“The Chinese disagree that it issues loans with the hope that its African partners default on the loans, and thereby grant it right to seize control of the valuable resources put forward as collateral. The Chinese explain that given the poor credit history of the African nations it engages with, the use of resource backed loans is the only reasonable way for it to protect its investment.”
I remember my first visit back to Nigeria in 2008 and couldn’t help but notice the excitement around Chinese food. While I was there, everyone was excited to take me to the same place, Golden Gate, a Chinese restaurant in Ikoyi. We are talking the same shrimp fried rice lunch special I get at my local Chinese restaurant in Chicago for $9 is packaged as premium food, which Nigerians pay top money for.
The more I visited Nigeria over the years, the more I noticed Chinese influence in the country. I have read many articles illustrating the role of China in the African economy and wanted to shed more light on the approach and execution. A significant source for this article is the New Africa documentary entitled China in Africa.
Over the past century, there has been a significant reduction is foreign occupation in Africa, however, over the past twenty years, China has catapulted from being a relatively small investor in the continent to becoming Africa’s largest economic partner. From roads, to railways, energy infrastructure and manufacturing plants, Chinese money and resources are flowing into the African continent like never before.
According to the China Investment Global Tracker, Chinese investments and contracts in sub-Saharan Africa over the past 15 years is over $304 billion. Below are the Top 5 countries with significant Chinese investment between 2005 and 2020:
-China Global Investment Tracker
-Lagos-Ibadan rail. Source: Alternative Africa
According to a Mckinsey study, there are over 10,000 Chinese firms in Africa, and these firms are responsible for 12% of Africa’s annual industrial output of $500 billion. These firms mostly play in the manufacturing, consulting, construction and real estate sectors. These Chinese firms have indeed created millions of jobs in Africa, about 89% of employees in Chinese companies are native Africans.
Even though there is a lot of to be applauded by this Chinese influence, the study also noted that managerial level jobs in Africa were usually left for Chinese nationals. Some Chinese employers were also found to subject workers to poor working conditions and engage in the illegal over-production of delicate resources.

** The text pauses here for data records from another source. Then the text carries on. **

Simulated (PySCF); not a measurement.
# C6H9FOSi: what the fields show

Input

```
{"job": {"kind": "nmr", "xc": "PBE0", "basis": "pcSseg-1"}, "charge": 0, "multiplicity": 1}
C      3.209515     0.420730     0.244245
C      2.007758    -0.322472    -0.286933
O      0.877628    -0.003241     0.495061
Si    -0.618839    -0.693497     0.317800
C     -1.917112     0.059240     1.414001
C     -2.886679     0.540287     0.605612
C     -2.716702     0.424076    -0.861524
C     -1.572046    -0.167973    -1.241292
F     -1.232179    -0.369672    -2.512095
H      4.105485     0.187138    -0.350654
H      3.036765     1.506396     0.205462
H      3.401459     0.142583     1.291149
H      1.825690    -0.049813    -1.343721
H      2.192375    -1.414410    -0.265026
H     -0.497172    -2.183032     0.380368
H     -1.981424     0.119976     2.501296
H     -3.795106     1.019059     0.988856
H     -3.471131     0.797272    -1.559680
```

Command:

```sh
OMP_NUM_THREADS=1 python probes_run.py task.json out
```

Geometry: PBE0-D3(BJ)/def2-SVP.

The West sees the Chinese job creation and infrastructure development as nothing more than a smokescreen to cover what is really going on. For the most part, the West believes that China uses bribes, opaque agreements, and the strategic use of debt to hold Africa countries captive to China’s demands. More importantly, the Africa is a strategic play part of China’s plan for world domination, through access to natural resources and military expansion.
However, many African leaders consider China to be a trustworthy ally with a genuine interest in the continent’s prosperity. Rightly or wrongly, China is perceived by African leaders as a nation that respects the culture and sovereignty of the African nations it engages with as opposed to the Western approach which has generally been viewed as an authoritarian approach.
An argument put forward by the Chinese skeptics is the idea that African governments are selling away their futures by falling for China’s “debt-trap diplomacy”. The belief is that the Chinese government employs a simple 4-step process to entrap its African partners:
- Identify an African government that needs funding for a large infrastructure project but is hindered by its poor credit rating
- Offer to fund and execute the infrastructure project on the basis that the African government puts forward the infrastructure itself or some of its natural resources as security for the loan
- Execute the infrastructure project using Chinese labor and expertise
- Claim ownership of the completed infrastructure along with any collateral natural resources when the African government fails to pay back the loan
The Chinese disagree that it issues the loans with the hope that African countries default on the loans, and thereby grant it right to seize control of the valuable resources put forward as collateral. The Chinese explain that given the poor credit history of the African nations it engages with, the use of resource backed loans is the only reasonable way for it to protect its investment.
However, one has to question why China would even issue loans to un-creditworthy nations in the first place. Would any reasonable creditor issue a loan knowing from the start that the borrower is almost certainly going to default on the loan? Quite understandably, many observers have examined the facts and concluded that China is simply using these infrastructure loans as a means of gaining ownership of key African resources.
A Few Excerpts:
- Kenya: In late December 2018, Kenya reportedly came close to default on Chinese loans to develop its largest and most lucrative port, the Port of Mombasa. This could have forced Kenya to relinquish control of the port to China.
- Zambia: The Zambian government was in talks with China about surrendering the Zambian state electricity company, ZESCO, as debt repayment since the country has defaulted on multiple Chinese loans for infrastructure projects
- Djibouti: The country owes over 80% of its GDP to China and in 2017, Djibouti became host to China’s first overseas military base.
-Port of Mombasa, Kenya. Source: Northern Corridor Transit and Transport Coordination Authority
My personal view is that having only recently escaped the shackles of colonialism in the 20th century, one would expect African leaders to be under no illusions as to the inherent risks in signing these deals with China. However, the truth be told, many African leaders are considering the short term benefits of these loans and ignoring the long term repercussion because these leaders will most likely not be in power to facilitate the payments when the payments become due.
A more effective and strategic approach to funding infrastructure projects would be raising bonds at attractive rates to incentivize African citizens to purchase, thereby, ensuring that wealthier Africans keep their money within the continent and reducing the likelihood of a foreign power taking over the continent.